As U.S. regulators race to write rules that will put Wall Street reform legislation into action, some industry groups are trying to apply the brakes, latching onto linguistic loopholes in the law to bolster their case.
The new law, which aims to prevent a repeat of the 2007-2009 financial crisis, requires regulators to potentially write hundreds of rules, many under a tight time-frame.
But in cases where the Dodd-Frank reform law leaves a bit of wiggle room on deadlines for final rules or effective dates, industry groups are urging regulators to take a deep breath and adopt a go-slow approach.
The argument is being made across the financial industry in areas such as derivatives market oversight; plans for liquidating large, failing financial institutions, and a crackdown on debit card fees.
We appreciate that Dodd-Frank imposes short and strict deadlines by which each agency must adopt various rules, says a December 6 letter from 11 industry groups to the Securities and Exchange Commission and the Commodity Futures Trading Commission, which are busy writing rules that will impact how the $600 trillion derivatives market is traded.
We respectfully note that the CFTC and SEC have discretion in determining when new regulatory measures will become applicable, the letter said. The industry groups who penned the letter include the Futures Industry Association and the Investment Company Institute.
In one key passage, the letter notes, Dodd-Frank requires swaps rules to take effect not less than 60 days after they are finalized, a phrase which suggests, according to the letter, that the gap can certainly be more.
The efforts may already be getting traction.
CFTC Chairman Gary Gensler last week delayed issuing a draft rule on commodity position limits designed to curb speculation. The draft rule ran into objections both from commissioners who want the agency to act quicker and those who fear moving too fast will damage the market.
But Dale Rosenthal, a professor at the University of Illinois, Chicago who has studied derivatives trading, senses desperation in industry's focus on language.
So they are resisting, but they are running out of tools, which is why they are starting to go to semantics, Rosenthal said. You are literally starting to fight over small words because you are not winning the larger battle.

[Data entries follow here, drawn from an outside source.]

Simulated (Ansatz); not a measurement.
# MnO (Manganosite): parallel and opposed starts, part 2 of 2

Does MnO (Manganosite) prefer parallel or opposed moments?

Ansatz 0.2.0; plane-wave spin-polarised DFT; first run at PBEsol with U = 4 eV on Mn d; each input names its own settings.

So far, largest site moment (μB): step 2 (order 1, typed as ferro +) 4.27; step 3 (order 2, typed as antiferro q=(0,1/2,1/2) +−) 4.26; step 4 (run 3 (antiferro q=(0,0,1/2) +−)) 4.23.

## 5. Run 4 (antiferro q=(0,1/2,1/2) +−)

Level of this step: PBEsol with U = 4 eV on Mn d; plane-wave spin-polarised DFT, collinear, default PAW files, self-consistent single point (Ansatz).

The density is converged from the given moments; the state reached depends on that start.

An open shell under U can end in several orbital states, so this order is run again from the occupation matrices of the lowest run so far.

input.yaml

FDIC, FED ALSO LOBBYING TARGETS
Gensler's ear is not the only one being bent -- the go-slow argument is being made to several agencies.
The American Bankers Association is urging the Federal Deposit Insurance Corp to take its time in crafting rules that will determine how large, failing financial firms seized by the government will be liquidated. The group notes the law does not specify a deadline for these regulations to be in place.
The nation's financial system would be well served if the FDIC used the flexibility granted by Congress to adopt a measured and deliberate approach to the development and implementation of its authority, the group wrote in a November 18 letter to the agency.
Both Bank of America and Visa have urged the Federal Reserve to use as much time as it can to implement a rule slashing debit card fees and forcing more competition among networks used to process transactions.
Some are arguing regulators just aren't ready to move.
The Chamber of Commerce is questioning why the new systemic risk council is busy writing rules on how to determine which non-banks will be subject to increased scrutiny by the Federal Reserve when the panel does not yet have all its members.
The Financial Stability Oversight Council is headed by the Treasury Department and includes other major regulators. The Chamber of Commerce notes, however, that the seat reserved for an insurance expert has not been filled and that the head of the council's research office has not been selected.
The current narrow focus of the Council may skew the discussions and decisions of the Council, potentially harming the economy with unintended consequences, the Chamber of Commerce wrote regulators in a November 5 letter.
Republicans have been highly critical of the new law and their gains in Congress may have emboldening industry to step up their calls for slower -- and lighter-handed -- rulemaking, some suggest.
It's better to get this right than to get it done quickly, John Damgard, president of the Futures Industry Association, told Reuters in an interview. Even people on both sides of the aisle have indicated that some of these deadlines aren't realistic, and the next Congress may very well take a good long look at the implementation issues.